Sunday, May 17, 1998

Theology conference encourages spiritualism, racial unity

Theology conference encourages spiritualism, racial unity
The Chicago Maroon
By Pamela Appea

Thirty years ago James Cone, currently of New York’s Union Seminary, burned the midnight oil, like any other intellectual , in order to write.

Cone, who had studied the great Western theologians and thinkers for years in the seminary, decided, however, to break away from what he deemed to be the uninspiring type of publication produced by his peers in order to pen the groundbreaking book entitled Black Theology & Black Power.

This single work opened the floodgates to theological and intellectual discourse across the nation on the discipline of black theology, a previously unheard of concept.
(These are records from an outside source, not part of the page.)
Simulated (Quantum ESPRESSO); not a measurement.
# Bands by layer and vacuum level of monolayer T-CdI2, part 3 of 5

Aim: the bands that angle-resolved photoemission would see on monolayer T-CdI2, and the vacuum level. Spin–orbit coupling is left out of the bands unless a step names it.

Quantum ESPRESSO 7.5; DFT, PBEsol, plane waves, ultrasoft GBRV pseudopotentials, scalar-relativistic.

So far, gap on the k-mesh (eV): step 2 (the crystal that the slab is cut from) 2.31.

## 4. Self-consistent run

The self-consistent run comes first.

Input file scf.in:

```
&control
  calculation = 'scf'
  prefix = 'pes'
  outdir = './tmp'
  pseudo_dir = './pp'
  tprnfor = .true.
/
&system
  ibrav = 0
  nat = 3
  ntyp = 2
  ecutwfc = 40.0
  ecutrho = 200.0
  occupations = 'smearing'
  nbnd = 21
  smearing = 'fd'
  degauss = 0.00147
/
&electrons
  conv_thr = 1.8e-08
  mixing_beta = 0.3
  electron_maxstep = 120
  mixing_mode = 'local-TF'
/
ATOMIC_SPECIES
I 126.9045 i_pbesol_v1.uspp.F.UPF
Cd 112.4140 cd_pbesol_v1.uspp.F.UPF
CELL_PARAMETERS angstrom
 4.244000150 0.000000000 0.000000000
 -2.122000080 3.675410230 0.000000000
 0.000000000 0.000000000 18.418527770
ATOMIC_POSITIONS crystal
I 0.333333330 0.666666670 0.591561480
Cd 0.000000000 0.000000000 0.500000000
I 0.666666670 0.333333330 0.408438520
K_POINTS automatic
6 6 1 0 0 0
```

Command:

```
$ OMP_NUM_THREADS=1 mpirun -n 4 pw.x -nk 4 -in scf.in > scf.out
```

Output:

This past weekend marked the first U of C black theology conference held anywhere in the United States. It was hosted by the Martin E. Marty Center and the University of Chicago Diversity School. The conference, organized by Associate Professor of Theology Dwight Hopkins, along with Divinity School students, was entitled “Black Theology as Public Discourse: From Retrospect to Prospect,’ and helped to honor the 30th anniversary of the publication of Cone’s book.

“I think we needed to be better prepared for the overwhelming response,” said Hopkins. “Hotels were not available. People called and said they could not come because there wasn’t a place to stay, particularly students. [This response demonstrates that] black theology is an essential issue.”

Over 2,500 community leaders, students and faculty congregated in Hyde Park in order to discuss, debate, and question black theology and examine black theological issues in relation to every social reality of blacks, both during the Civil Rights movement of the 1960s and current times.

Cone, Cornel West, professor of Afro-American studies and religion at Harvard University, Manning Marable, professor at Columbia University, and Emilie Townes, of the St. Paul School of Theology, were featured speakers for the conference. The conference also featured workshops and panel discussions.

West spoke Friday, April 3, at the Rockefeller Memorial Chapel about the relevance of black rage with black individuals’ intense desire to be considered human, which every individual grapples with in their lives from a theological standpoint.

“[Cone’s] classic … changed the lives of thousands and thousands of young brothers and sisters who were trying to reconcile the times of the Civil Rights movement and their own Christianity,” said West.

Cone spoke on the afternoon of Saturday, April 4 for the annual U of C Aims of Religion Address at Rockefeller Memorial Chapel. Cone talked about his awakenings, prompted by the unjust assassination of Martin Luther King Jr.

“The Civil Rights and the Black Power movements awakened me from my theological slumber. The curriculum at Garrett and Northwestern did not deal with the questions that black people were asking,” said Cone.

Cone detailed the beginning of his search for his “theological identity.”
“Malcolm taught me how to make theology black and to not be ashamed of my African roots. Martin taught me how to make theology [truly] Christian and to deal with socio-political injustices,” he said.

In that time period Cone declared that his identity was transformed from a Negro theologian to a black theologian.

“As someone who has followed black theology, it has challenged me to be critically engaged with issues of black liberation … and to rethink creatively the foundations of the black theological movement,” said Kazi Joshua, director of organization for the conference, research assistant to Hopkins, and a third-year student in the Divinity School.
Cone went on to discuss the idea that liberation theology must strive to include disenfranchised individuals of other minority groups.

“After the Holocaust, theologians asked whether anti-Semitism was an extractable segment of the C Christianity. [Then] Feminist theologians asked whether patriarchy is so deeply rooted In Christianity. Gay and lesbian theologians are asking whether homophobia is part of the Christianity, third-world theologians are asking the same,” he said.

Cone challenged individuals to explore Christianity, which he says has been used for unjust purposes by white theologians and white ministers.

“Christianity was used to justify slavery, colonialism, and socio-economic injustices for over 500 years. I sometimes wonder how they are not embarrassed with their unwillingness to deal with the issues,” he said.

Cone concluded that individuals should not give up hope. However, Cone believes the “radical edge of theology” should not be dulled or dropped, but rather honed for education, racial healing, and theological discourse.